Worker¶
Overview¶
Workers provide two functions:
- Compute tasks as directed by the scheduler
- Store and serve computed results to other workers or clients
Each worker contains a ThreadPool that it uses to evaluate tasks as requested by the scheduler. It stores the results of these tasks locally and serves them to other workers or clients on demand. If the worker is asked to evaluate a task for which it does not have all of the necessary data then it will reach out to its peer workers to gather the necessary dependencies.
A typical conversation between a scheduler and two workers Alice and Bob may look like the following:
Scheduler -> Alice: Compute ``x <- add(1, 2)``!
Alice -> Scheduler: I've computed x and am holding on to it!
Scheduler -> Bob: Compute ``y <- add(x, 10)``!
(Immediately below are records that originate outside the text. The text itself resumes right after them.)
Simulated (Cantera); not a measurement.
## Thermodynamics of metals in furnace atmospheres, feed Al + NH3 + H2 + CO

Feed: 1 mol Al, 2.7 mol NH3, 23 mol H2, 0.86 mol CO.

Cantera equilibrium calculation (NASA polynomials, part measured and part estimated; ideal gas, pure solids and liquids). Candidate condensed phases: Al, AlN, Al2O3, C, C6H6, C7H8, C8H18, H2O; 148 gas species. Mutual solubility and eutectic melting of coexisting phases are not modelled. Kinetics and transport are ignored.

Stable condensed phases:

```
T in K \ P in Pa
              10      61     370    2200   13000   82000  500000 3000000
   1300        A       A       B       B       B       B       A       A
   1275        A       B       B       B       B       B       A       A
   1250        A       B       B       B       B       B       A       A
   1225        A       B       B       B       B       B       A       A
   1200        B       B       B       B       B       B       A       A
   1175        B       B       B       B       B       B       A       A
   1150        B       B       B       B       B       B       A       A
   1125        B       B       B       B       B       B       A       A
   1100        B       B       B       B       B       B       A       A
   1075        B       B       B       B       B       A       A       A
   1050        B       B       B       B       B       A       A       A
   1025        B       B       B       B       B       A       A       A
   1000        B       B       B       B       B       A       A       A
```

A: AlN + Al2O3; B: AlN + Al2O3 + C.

You will need x. Alice has x.
Bob -> Alice: Please send me x.
Alice -> Bob: Sure. x is 3!
Bob -> Scheduler: I've computed y and am holding on to it!
Storing Data¶
Data is stored locally in a dictionary in the .data
attribute that
maps keys to the results of function calls.
>>> worker.data
{'x': 3,
'y': 13,
...
'(df, 0)': pd.DataFrame(...),
...
}
This .data
attribute is a MutableMapping
that is typically a
combination of in-memory and on-disk storage with an LRU policy to move data
between them.
Thread Pool¶
Each worker sends computations to a thread in a concurrent.futures.ThreadPoolExecutor for computation. These computations occur in the same process as the Worker communication server so that they can access and share data efficiently between each other. For the purposes of data locality all threads within a worker are considered the same worker.
If your computations are mostly numeric in nature (for example NumPy and Pandas
computations) and release the GIL entirely then it is advisable to run
dask-worker
processes with many threads and one process. This reduces
communication costs and generally simplifies deployment.
If your computations are mostly Python code and don’t release the GIL then it
is advisable to run dask-worker
processes with many processes and one
thread per process:
$ dask-worker scheduler:8786 --nprocs 8 --nthreads 1
This will launch 8 worker processes each of which has its own ThreadPoolExecutor of size 1.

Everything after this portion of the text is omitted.